When we named racial equity as a priority in our strategic plan, we also named it a value to start our own internal learning journey as an organization and as individuals. Starting in 2019, each month, we feature a "What We're Reading" section in our Member News that highlights what people in the Funders Together network are reading to expand their understanding of racial equity. This page is an archive of past articles, blog posts, and books that were featured in past editions of the FTEH Member News. We hope this will spur inspiration for your personal or organizational racial equity work and that you'll learn alongside us.
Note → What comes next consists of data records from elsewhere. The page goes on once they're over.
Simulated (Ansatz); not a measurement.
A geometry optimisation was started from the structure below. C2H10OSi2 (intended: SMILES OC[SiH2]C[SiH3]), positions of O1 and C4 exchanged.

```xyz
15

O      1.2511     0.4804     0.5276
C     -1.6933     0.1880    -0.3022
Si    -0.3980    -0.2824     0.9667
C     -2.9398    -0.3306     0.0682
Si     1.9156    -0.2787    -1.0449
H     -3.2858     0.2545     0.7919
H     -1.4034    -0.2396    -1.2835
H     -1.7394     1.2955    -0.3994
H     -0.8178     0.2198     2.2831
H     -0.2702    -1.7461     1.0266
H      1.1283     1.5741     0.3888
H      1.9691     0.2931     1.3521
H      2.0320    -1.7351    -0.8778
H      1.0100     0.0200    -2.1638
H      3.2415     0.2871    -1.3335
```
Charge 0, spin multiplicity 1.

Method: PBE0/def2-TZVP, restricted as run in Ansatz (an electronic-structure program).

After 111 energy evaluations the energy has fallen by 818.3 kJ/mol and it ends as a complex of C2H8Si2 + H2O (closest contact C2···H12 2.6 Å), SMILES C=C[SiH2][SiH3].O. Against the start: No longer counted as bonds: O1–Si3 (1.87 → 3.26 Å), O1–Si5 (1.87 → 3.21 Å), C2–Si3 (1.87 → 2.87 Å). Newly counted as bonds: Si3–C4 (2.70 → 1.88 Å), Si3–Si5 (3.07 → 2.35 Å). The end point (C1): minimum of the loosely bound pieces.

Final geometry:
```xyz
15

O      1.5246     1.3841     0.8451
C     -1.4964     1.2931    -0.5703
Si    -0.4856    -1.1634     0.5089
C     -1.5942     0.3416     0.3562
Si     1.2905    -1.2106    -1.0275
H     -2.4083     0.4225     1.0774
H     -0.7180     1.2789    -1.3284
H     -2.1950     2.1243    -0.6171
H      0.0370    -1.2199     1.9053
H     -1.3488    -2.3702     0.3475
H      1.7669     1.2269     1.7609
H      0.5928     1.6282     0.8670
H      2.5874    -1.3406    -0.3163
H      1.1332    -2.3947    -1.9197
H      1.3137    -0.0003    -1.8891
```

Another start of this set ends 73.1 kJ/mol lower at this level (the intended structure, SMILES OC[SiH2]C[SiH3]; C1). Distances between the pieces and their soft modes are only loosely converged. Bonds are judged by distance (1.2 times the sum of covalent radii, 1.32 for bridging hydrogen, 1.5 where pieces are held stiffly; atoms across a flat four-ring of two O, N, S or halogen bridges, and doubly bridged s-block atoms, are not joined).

What We're Reading in: 2024 | 2023 | 2022 | 2021 | 2020 | 2019
What We're Reading: Rest is Resistance: A Manifesto by Tricia Hersey
Who's Reading It: Tia Smith, Director of Membership and Programs, Funders Together to End Homelessness
Rest is resistance is not just a call to rest. It is a call back to self, a call to community, and a call to our humanity. This self-proclaimed manifesto begins with a series of affirmations: “Your body is a site of liberation. It doesn't belong to capitalism. Love your body. Rest your body. Move your body. Hold your body.”
As I reflect on our new strategic framework that includes our call to organization wellness and "love and disruption," I feel challenged. I feel challenged to accept rest as a birthright and a necessary tool for liberation and justice - not a time to be earned. The book calls us to rest as a deliberate action, or inaction in some instances. It offers us an opportunity to be fully present instead of detaching into task lists, to tune into our inherent knowing, and to embrace rest as a portal for liberation.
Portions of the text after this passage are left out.